On Abbasid Poetry

Article appeared in Emel magazine Issue 76 January 2011. Reproduced with kind permission.

The first in a collection of pieces delving into Islamic history and its relevance today, Tam Hussein explores the power of poetry in the Abbasid Empire and its subsequent influence on the analysis of the Qur’anic language.

In the 8th century, al-Mansur the second Abbasid caliph, overheard his son reciting an ode of the pre-Islamic poet al-Musayyab to the philologist and tutor al-Mufaddal al-Dabbi. After the lesson, he expressed his pleasure at the poem saying, “If only someone would collect the best verses of these poets.” Al-Mufaddal did exactly that and bequeathed to Qur’anic exegetes, philologists and lovers of literature one of the finest anthologies of short verse in the Arabic language.

Al-Mufaddal’s academic efforts however, were not untypical of the litterateurs, poets and scholars of the Abbasid period (750-1258CE). In fact, their combined effort resulted in Arabic prose and poetry flowering and leaving their mark in world literature. Take for example the poet Abu Nuwas (756-814). This irresolute Marlowesque wordsmith is best known to us as the hedonistic trickster in The Arabian Nights, but his poetry influenced Urdu verse just as much as it influenced the quatrains of Omar Khayyam and Hafiz. It is no exaggeration to say that since the establishment of Baghdad in 762 to its destruction in 1258, thousands of literary figures passed through the heart of the Islamic empire and enriched our common heritage.

But why would a caliph, whose empire stretched from the borders of India to North Africa, be so concerned with the trifling matter of poetry? Because al-Mansur understood the power of language. He came from a tradition where words uttered by men could mean life and death; for in the harsh climate of Arabia where one might bite into the bitter colocynth to stave off hunger, traverse vast distances for pasture, and fight men whose ancestors had insulted yours – the word was the only thing that was valued. This portable capital could, if recited to a king or patron, earn one honour, fame and gold. A vitriolic insult set to verse could gain victory even before swords had clashed. A wrong turn of phrase on the other hand, could be your last as the case of the famous Mutannabi (915-965) showed. He was killed by a tribal leader whom he had previously lampooned. Hence, al-Mansur understood that sticks and stones didn’t break bones but words certainly did. The Abbasid revolution had started with people reciting invective verses against the Umayyad dynasty and ended with his brother al-Saffah, ‘the blood shedder’ seizing the Caliphate by massacring the whole clan at a banquet. Al-Mansur knew he had a problem of legitimacy and in true Arab fashion put forward the poets to propagandise the right of the Abbasids to rule.

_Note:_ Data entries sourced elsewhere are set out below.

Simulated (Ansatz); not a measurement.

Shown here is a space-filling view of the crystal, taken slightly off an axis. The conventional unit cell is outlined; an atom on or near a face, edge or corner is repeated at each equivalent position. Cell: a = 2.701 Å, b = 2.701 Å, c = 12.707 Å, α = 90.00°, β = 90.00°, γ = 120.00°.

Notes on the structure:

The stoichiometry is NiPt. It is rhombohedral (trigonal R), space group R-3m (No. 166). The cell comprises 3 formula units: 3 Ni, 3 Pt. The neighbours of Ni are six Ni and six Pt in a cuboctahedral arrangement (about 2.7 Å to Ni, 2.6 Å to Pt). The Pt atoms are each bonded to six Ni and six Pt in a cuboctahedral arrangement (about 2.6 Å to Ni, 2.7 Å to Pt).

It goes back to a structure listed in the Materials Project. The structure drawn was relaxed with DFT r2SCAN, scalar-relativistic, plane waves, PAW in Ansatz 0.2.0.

Consequently, it was Abbasid patronage that created a climate where poets flocked to Baghdad in order to harvest the fruits of Abbasid generosity. Whilst these poets and litterateurs were far from being paragons of virtue, they excelled in verse, created new poetic forms, contributed to philology and literature, thereby inadvertently preserving the linguistic miracle of the Qur’an. Thus when al-Hatimi, the courtier and literary critic, turned up at a salon in Baghdad in 963 where the poet Mutanabbi was giving lessons to his students, what resulted from their heated discussions was a clarification on the meaning of hyperbole and metaphor, which ultimately furthered our understanding of the Qur’an. Even when poets exchanged insults they preserved the ingenuity of the classical language. To illustrate this, when Jarir (d.728), the famous Umayyad poet insulted his rival, al-Farazdaq (d.730) by attacking the virtue of his sister, Jarir forgot that he was from the tribe known as Banu Kulayb (loosely translated as ‘the sons of the puppies’). And although classical Arabic does not possess any words of profanity, al-Farazdaq responded with verses that ran on the theme of dogs: bitches and their puppies. Whilst comic, this famous exchange is to this day studied in order to comprehend the sheer complexity of the Qur’anic language.

It is true that scholars of the time warned against the wordsmith, but in spite of their irreverent personalities the scholars recognised that there was genius in some of these artists. They appreciated that Bashar ibn Burd (714-784) may have been obnoxious, but he was a great poet especially considering that he was blind from birth. They acknowledged that the language of the Qur’an could be preserved in the unlikeliest people and so continued to study them. And whilst modern Arab poets have done well to draw inspiration from Western literature we have preferred to ignore some of the most remarkable achievements in world literature.